“You don’t create much nowadays,” says Adelaide-born chef Andre Ursini, MasterChef alumnus and the man behind Andre’s Cucina and Polenta Bar. “We didn’t create it,” he says matter-of-factly, speaking to Broadsheet about his 100-layer lasagne.
“It’s owed to Mario Batali,” a celebrity chef who runs an upmarket Italian restaurant in New York City – Del Posto. “This is my interpretation of his dish,” says Ursini.
When his Frome Street eatery opened nearly seven years ago, it was a trailblazer in Adelaide’s wave of shared European cuisine. And it’s this constant reinvention that calls for dishes such as the 100-layer lasagne. “Every week we play around with different things,” says Ursini, referring in part to the work of his research and development chef, Laura Cassai.
“Lasagne’s a celebratory dish in our family,” says Ursini. But this is a far cry from what Nonna brings to the table. Only a part of his repertoire since mid-2016, the 100-layer lasagne has a three-or-four-day turn-around time. We visit his Prospect test kitchen to take a look at how the labour-intensive dish comes together.
THE PASTA
A good lasagne rests on the quality of its fresh pasta sheets. Ursini and his team use the “same recipe [as for] normal pasta”, though it’s laminated a bit more, he says. It’s a process that involves folding the dough into a smaller parcel and feeding it back into the pasta machine.
“You’ve got to roll [each sheet] to get it as thin as possible,” says Cassai. Working each pasta sheet to “translucence” requires discipline. “That’s the art of pasta-making,” says Ursini. “There’s a fine line between it breaking and it being delicate in the mouth.”
Despite its name, the “100-layer” lasagne doesn’t actually contain 100 pasta sheets. “It’s probably about 60 or 70,” says Ursini. “It depends how disciplined our chefs are, ‘cause it’s so labour-intensive.” The rest of the layers include bolognese, béchamel and cheese.
THE SAUCES
Next come the binding agents: bolognese and béchamel. Because the dish is so delicate, Ursini’s bolognese is not heavy or rich. Rather, “as white as possible … slightly blushing with tomato.” “There’s [also] a slight smokiness from the pancetta, which we pound out,” he says.
Ground in-house, the mince has to be “really fine”. “Think about all those really light pasta sheets that have to layer on top of each other,” says Ursini. “You can’t have chunks [of mince].”
Given it’s so pasta-heavy, the lasagne needs a secondary sauce component. Incorporating a white sauce – like a béchamel – allows the flavours of the dish to “sing more” says Ursini.
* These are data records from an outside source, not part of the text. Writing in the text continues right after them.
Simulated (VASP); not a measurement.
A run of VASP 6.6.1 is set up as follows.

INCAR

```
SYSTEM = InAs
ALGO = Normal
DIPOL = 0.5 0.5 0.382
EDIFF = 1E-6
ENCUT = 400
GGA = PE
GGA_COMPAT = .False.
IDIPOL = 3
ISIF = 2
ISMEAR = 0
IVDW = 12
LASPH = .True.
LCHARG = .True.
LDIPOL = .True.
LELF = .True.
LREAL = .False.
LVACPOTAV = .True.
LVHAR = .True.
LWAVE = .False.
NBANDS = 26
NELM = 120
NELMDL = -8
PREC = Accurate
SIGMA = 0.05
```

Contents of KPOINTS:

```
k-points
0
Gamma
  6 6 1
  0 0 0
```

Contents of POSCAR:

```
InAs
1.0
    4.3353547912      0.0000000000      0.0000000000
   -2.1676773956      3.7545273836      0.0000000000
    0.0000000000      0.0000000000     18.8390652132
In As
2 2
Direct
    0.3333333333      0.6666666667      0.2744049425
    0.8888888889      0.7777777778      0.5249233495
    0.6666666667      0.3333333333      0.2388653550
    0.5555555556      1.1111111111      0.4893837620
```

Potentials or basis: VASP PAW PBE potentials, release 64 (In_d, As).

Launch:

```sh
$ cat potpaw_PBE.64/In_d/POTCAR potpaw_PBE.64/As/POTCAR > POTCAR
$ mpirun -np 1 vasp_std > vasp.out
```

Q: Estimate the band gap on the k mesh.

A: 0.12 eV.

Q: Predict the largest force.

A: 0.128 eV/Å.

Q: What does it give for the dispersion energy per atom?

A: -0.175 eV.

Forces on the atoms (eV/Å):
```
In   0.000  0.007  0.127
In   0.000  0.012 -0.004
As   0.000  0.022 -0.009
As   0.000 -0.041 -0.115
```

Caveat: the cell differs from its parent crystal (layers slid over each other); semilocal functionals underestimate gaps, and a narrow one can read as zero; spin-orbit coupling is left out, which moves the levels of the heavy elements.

“We play around with [the béchamel],” he says. Most recently, for Mother’s Day, he used a cauliflower béchamel: cauliflower is boiled with milk to create a puree that’s then folded into the sauce. He’s also experimented with a béchamel infused with imported white truffles from Alba, Italy. “We threw costings out the window for that one,” he says, laughing.
ASSEMBLY
Each pasta sheet is blanched in hot water, then shocked in cold water prior to layering. “It’s easier to have it all cooked off before [assembly],” adds his chef, Laura Cassai. It expedites the already-tedious assembly process in which, “Every component goes on every layer … like a traditional lasagne, but we put a lot less.” A small amount of grated mozzarella and Parmigiano cheese is also scattered in-between layers.
SERVING
This is where Ursini’s interpretation diverges most from Batali’s. “They [at Del Posto] fry the top off in ghee [clarified butter] … and serve it in a pool of rich red sugo,” says Ursini. “It’s got this Americanism about it; it’s meant to remind you of when you were a kid and Nonna [gave] you the edge of a crunchy lasagne.”
“I’ve eaten it so many different ways,” says Ursini, who used to serve the lasagne fried-off. “I would be at home and I’d just warm it up in the oven, and it eats better; I can taste the flavours better. You’re doing all this refined [work]… and then frying the shit out of the top of it.”
When asked if he’ll serve it fried-off again, “No, I think that’s done. We’re serving it based on what we’ve learnt in the past and how we think it eats better.”
Before serving the lasagne is cold-set in the fridge and then turned out on the bench. “We trim up the sides, the off-cuts… eat them,” Ursini adds, laughing. “Then it’s portioned ready for service.”
There’s no crunch on the finished product. It’s warmed through in the oven, portion-by-portion, preserving the subtle flavours of the béchamel and bolognese. Serving the lasagne in sugo, “It becomes all about that tomato-y flavour and not the nuances of the pasta dish,” he says. Instead, his version is served in a pool of béchamel.
While it’s “whipped out on special occasions,” the 100-layer lasagne is known to sporadically make its way to Ursini’s restaurant. “Because we do menu fisso – which is per-head – the staff don’t sell it, it just appears on your plate.”
“It’ll pop up on social media,” says Ursini. But he issues a warning, “A lot of the dishes we put up … you’ve ‘gotta be there that night or the next to get them.” So if you spy the 100-layer lasagne on his social-media channels – be quick – because it’s not likely to last the night.